INFO: Calculating goodness of fit...
...

5.4. Parameter Validation


Parameter validation should be performed in each MADlib function with the help of support module (TO BE DEFINED). Below is a sample list of common validation tests:

For simple arguments (scalar, array):

  • data type check
def Boolean check_type( arg_value, expected_type) 
  • value range check
def Boolean check_value_range( arg_value, expected_type, min, max) 

For table/view reference arguments:

  • existence check (including schema)
def Boolean check_rel_existence( relation_name) 
  • row count sanity check (in rare cases)
def Boolean check_rel_rowcount( relation_name, min, max) 
  • expected structure check
def Boolean check_rel_column( relation_name, column_name, data_type)

5.5. Multi-User and Multi-Session Execution


In order to avoid unpleasant situations of overwriting or losing results MADlib functions should be ready for execution in multi-session or multi-user environment. Hence the following requirements should be met:

  • Input relations (tables or views) should be used for read only purposes.

  • Any common results table should be locked in ACCESS SHARE MODE.

LOCK TABLE madlib.sv_model IN ACCESS SHARE MODE;

Any execution specific tables should be locked in EXCLUSIVE MODE after creation.

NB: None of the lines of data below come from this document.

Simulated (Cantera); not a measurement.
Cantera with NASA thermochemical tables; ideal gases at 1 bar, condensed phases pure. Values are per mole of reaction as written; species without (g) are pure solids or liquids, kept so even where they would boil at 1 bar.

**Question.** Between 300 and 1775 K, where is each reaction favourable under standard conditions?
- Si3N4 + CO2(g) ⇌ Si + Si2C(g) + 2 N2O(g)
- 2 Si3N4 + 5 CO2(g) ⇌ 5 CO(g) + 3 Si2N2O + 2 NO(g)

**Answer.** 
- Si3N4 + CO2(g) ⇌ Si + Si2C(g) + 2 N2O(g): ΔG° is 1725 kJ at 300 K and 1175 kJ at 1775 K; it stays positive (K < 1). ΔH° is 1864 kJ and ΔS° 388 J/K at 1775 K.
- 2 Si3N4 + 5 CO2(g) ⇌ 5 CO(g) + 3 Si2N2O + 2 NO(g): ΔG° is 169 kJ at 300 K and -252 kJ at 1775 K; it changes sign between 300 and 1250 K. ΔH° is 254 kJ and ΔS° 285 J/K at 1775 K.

LOCK TABLE my_schema.my_output_1 IN EXCLUSIVE MODE;

There is no need to release LOCKS as they will persist anyway until the end of the main UDF.

  • Common output tables should have a PK column set to ensure data safety. The unique ID can be supplied by the user as an argument or, if not provided, should be auto-generated from a sequence. Separate sequences should be created for each table during module installation, for example to create a sequence for madlib.sv_model table you can run:
CREATE SEQUENCE madlib_sv_model START 1;

Then the unique ID can be generated in the following way:

SELECT nextval('madlib_sv_model');
 nextval 
---------
       1
SELECT nextval('madlib_sv_model');
 nextval 
---------
       2